Syan Tan wrote:
Could you explain what first pre-image and second pre-image attack
is again ? It sounds like you're saying that because a hash functions
are one-way functions, that there is no feasible way to get X efficiently if
X is the message and you have Y, the hash , because there's no efficient
inverse F. Also , the collision algorithms seem pretty trendy and
incomprehensible.
Yes, that's correct. See
http://en.wikipedia.org/wiki/Cryptographic_hash_function. The discussion
on GPCG was about the ability to modify a digital photograph (of a car,
taken by a radar speed camera) and still retain the same MD5 hash. An
Australian court accepted the argument that because it was easy to find
collisions in MD5, and since the MD5 hashes of the speed camera photos
were used to assure their authenticity, then there is no way to be sure
that the photos had not been tampered with. I argued that teh court was
mistaken, because just because MD5 is vulnerable to collisionsattacks
doesn't mean it is vulnerabile to second pre-image attacks (and no-one
has demonstarted such vulnerability). Horst argued incorrectly that I
was mistaken.
I looked up google, and the series of events seems to be:
1. Aug 2004, Chinese cryptographers brag that they have computed a
collision for a message , using a super computer, and publish a 4
page result, without explaining how they did it.
2. Oct 2004, Australian researchers, miffed that they didn't get to publish
their expertise, publish a 100 page paper outlining how they analysed
the MD5 algorithm and found certain conditions how an algorithm could
be found, but don't find the algorithm
3. March 2005, a czech researcher publishes his laptop algorithm for
collision finding, and estimates that a laptop is about 25-100 times
slower than a super computer, and that their algorithm is 10x faster
than the chinese secret algorithm
-Chinese researchers release their algorithm, after the czech researchers.

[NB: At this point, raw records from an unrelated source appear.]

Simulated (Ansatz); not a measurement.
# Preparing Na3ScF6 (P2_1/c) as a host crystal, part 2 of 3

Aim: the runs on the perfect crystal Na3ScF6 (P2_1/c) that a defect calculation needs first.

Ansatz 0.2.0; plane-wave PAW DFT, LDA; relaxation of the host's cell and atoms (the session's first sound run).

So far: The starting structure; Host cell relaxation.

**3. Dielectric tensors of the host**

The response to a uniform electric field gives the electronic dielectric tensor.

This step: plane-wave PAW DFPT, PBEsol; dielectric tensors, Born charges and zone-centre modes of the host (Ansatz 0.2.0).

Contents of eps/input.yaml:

4. Daum and Lucks demonstrate two Postscript fields which hash to teh
same MD5 value but which print two completely different documents. The
technique is to use the Czech algorithm to find two "colliding" blocks
of random bytes i.e. they both hash to teh same MD5 value. These are
appended to a Postscript file which contains two different documents and
some code which causes one or other of the documents to be rendered
depending on which of the two MD5-colliding blocks of random bytes
appears at the end of the file. Due to a block entension weakness in teh
MD5 algorithm, if A and B are blocks of data which hash to the same MD5
value, then MD5(c + A) == MD5(c + B) where + means append.
Is it correct that the messages only differ at the end of the message,
where a block of bytes that match a md5 processing boundary is appended,
and that you were saying that the brute force search by inserting
or changing random 'invisible' characters or bits in a maliciously modified
original message is as hard a problem as reverse guessing a message from a hash ?
How does this affect using a notary ?
It doesn't. I said "somewhat relevant", but I should have said
"peripherally related".
Tim C
Apparently, the complaint was
that MD5 is insecure, and the court disallowed a photograph's MD5 signature
because MD5 was theoretically flawed, but also because the original MD5 signature
did not take in all the bits of the photograph for signature generation, but
just the timestamp and text attached to the photo, and that gnumed should
always include the entirety of data for hashing. Also, there was an
argument about how a postscript program was regarded as a document, and
that it switched on the final collision matching block of bytes appended
to the program, but it contained both the real message and the altered
message anyway, and you argued that all documents should be inspectable
as source, and then someone else argued that if it was easily provable
a postscript document contained alternate messages by inspection,
legally , the signature was non-binding anyway; someone else argued that
if one could satisfy a court the intent of signing wasn't there or
signing was done under duress or false pretences , then it was also
non-binding.
Rats, wished someone had told me that when I signed that
ratfink real estate agent's document..
On Sat Aug 13 5:58 , Tim Churches sent:
Sebastian Hilbert wrote:
Hi all,
Does anyone know if Horst is still reading this? I have tried to contact him
regarding gnotary but he may be too busy to answer my mails.
Any help is appreciated.
Sebastian
He actively posts to the GPCG 9general practice computer group) mailing
list - just yesterday I had a friendly online argument with him over
collision versus pre-image attacks agianst the MD5 hash algorithm (which
is somewhat relevant to gnotary, actually).